Eataly: Rome’s Food and Drink Park

Eataly: Rome’s Food and Drink Park

Explore Rome’s hottest new attraction: Eataly. A culinary theme park with all-Italian foods and more. There are choices for all tastes: Drink an Italian IPA in the beer room, have fried prawns and white wine, have a Florentine steak and a glass of barolo, find the ultimate cook book, learn how to make pasta, etc, etc.

On June 12 2012 the once abandoned terminal right next to the Ostiense station transformed itself into Eataly – a theme park dedicated entirely to Italian food and drink. Oscar Farinetti, the creator of Eataly, described his project as a Disneyland dedicated to Italian beauty, style, and culinary genius. Oscar Farinetti’s slogan La Bellezza Ci Salvera’ (Beauty Will Save Us) has created a lot of hype and Eataly is now a top destination for Italians.

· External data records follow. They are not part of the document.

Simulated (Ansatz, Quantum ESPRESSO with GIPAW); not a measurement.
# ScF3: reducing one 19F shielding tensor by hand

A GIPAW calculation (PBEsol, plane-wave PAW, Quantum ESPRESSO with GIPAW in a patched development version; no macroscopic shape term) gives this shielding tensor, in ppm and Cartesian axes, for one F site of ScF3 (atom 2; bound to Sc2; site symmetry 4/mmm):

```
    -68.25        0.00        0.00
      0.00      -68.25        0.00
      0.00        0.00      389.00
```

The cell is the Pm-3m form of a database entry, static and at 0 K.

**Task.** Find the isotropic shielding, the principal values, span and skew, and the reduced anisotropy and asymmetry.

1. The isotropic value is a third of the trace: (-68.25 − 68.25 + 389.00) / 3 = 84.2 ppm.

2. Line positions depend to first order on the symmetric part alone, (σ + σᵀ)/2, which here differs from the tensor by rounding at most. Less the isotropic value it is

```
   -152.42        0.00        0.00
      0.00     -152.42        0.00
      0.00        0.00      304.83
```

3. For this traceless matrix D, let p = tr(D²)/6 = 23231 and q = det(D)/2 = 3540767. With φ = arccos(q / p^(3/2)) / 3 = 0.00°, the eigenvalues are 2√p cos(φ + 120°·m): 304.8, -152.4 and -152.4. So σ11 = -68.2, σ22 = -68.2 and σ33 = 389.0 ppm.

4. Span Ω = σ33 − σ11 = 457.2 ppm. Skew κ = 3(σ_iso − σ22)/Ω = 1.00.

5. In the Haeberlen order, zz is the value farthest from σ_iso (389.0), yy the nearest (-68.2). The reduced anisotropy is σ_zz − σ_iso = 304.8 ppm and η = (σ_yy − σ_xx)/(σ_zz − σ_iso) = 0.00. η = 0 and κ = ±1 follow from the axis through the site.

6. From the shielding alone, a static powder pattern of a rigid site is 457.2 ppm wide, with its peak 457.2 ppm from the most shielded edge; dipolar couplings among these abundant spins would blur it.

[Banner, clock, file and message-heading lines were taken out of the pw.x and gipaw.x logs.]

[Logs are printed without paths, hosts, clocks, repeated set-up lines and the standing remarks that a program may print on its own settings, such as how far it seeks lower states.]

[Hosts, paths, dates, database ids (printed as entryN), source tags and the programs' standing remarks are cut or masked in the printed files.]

Oscar Farinetti is an eclectic man, an entrepreneur and street philosopher. In a recent youtube video he talks about the three orgasms of civilization: sex, food, and poetry. He values narrative and poetics and their relation to food. Farinetti wants to narrate food. He hits a winning note because food in Italy is not just sustenance; food is a big part of culture. What happens at the table is of utter importance and may reflect much bigger concerns. Oscar Farinetti’s invention is not only an economic success but also an incentive for getting Italy up again with a common concern: food. Eataly has given a big push in a city where innovation is faltering by creating new jobs and providing food-related cultural activities. 

The space is divided between 3 floors and offers 23 different locations specializing in all the hottest Italian foods: Neapolitan pizza, spaghetti, fish, fried seafood, rotisserie chicken, panini, piadine, meats, cold cuts, cheeses, breads and bakery goods. The complex can seat up to 1588 people. The history of food and culture is an important part of Eataly. The 14 thousand local products are introduced to the guests with didactic signs explaining the origins of the product and its particular history. There are 8 areas where visitors can observe foods been made, from artisanal pasta to mozzarella. The third floor has a conference room for lectures and there are weekly courses offered throughout Eataly in 8 designated classrooms and info sessions in 40 instructional areas. My favorite spot on the first floor is the fried fish corner, where you can get fritto misto (mixed seafood/fish fry) and a glass of good Roman dry white wine. After that you can have an espresso at the Gran Bar Illy downstairs and browse the bookstore. Eat, then walk it off, and eat again.

Besides offering a vast selection of Italian wines and Italian beers (yes, thats right!), Eataly has old school Italian soft drinks that were popular before the saturation of American soda on the local market. Drinks with funny names such as cedrata and chinotto. I remember having a cedrata at my friends grandparents house in the country outside of Rome; the drink soon after disappeared from my sight never to be seen again. This bright yellow-green drink is made from the fruit of the citron tree brought to Italy by the Arabs in the 10th century. The flavor is hard to describe, it is citrusy but there is a very particular twist to it because it is not made with either lemons nor oranges. Another classic is the chinotto made with the small bitter fruits of the myrtle-leaf orange tree. The color of chinotto is dark the taste is bittersweet and herbal. The same fruit is used to make Campari. Chinotto is considered the old man’s Coca Cola by the young generation although now it is having a resurgence in popularity and is used is cocktails such as the Sotto Chinotto served at Eataly.